December 31, 2008 at 7:13 pm
andrewd.smith (12/23/2008)
Here's a method of calculating the Nth working day in the future without using a CTE or tally table.
DECLARE @days intSELECT @days = 10
DECLARE @inputDate datetime
SELECT @inputDate = '2008-12-23'
DECLARE @weekDay int
SELECT @weekDay = DATEDIFF(day, 0, @inputDate) % 7
/* @weekDay = 0 (Monday), 2 (Tuesday), ... , 5 (Saturday), 6 (Sunday) */
DECLARE @dayOffset int
SELECT @dayOffset = CASE @weekDay
WHEN 6 THEN @days + (@days / 5) * 2 /* Sunday */
WHEN 5 THEN 1 + @days + (@days / 5) * 2 /* Saturday */
ELSE @days + ((@days + @weekDay) / 5) * 2 END
SELECT DATEADD(day, @dayOffset, @inputDate)

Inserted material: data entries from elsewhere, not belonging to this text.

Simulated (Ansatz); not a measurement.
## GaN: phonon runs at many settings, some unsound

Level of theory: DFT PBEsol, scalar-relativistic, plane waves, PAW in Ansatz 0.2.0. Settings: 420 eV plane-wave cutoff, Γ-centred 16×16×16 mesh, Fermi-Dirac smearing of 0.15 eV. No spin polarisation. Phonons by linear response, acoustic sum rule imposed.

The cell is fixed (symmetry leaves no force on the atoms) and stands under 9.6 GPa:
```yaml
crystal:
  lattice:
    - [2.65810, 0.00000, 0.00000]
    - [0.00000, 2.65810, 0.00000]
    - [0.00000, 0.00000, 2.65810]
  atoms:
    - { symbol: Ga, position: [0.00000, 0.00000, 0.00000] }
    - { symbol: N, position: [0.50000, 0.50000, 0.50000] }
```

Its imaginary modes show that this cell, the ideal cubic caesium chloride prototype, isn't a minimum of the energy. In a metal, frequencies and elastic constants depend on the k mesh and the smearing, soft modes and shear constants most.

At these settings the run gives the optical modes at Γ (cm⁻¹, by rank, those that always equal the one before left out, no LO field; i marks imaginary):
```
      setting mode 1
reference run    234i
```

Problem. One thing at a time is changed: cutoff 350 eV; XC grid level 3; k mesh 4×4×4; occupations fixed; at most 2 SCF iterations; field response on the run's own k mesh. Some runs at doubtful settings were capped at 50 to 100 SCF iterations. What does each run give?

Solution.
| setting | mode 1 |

The method only works if [font="Courier New"]@days > 0[/font].
If [font="Courier New"]@inputDate[/font] is guaranteed to be a working day (neither Saturday nor Sunday), then the expression simplifies to:
DECLARE @days intSELECT @days = 10
DECLARE @inputDate datetime
SELECT @inputDate = '2008-12-23'
SELECT DATEADD(day, @days + ((@days + DATEDIFF(day, 0, @inputDate) % 7 ) / 5) * 2, @inputDate)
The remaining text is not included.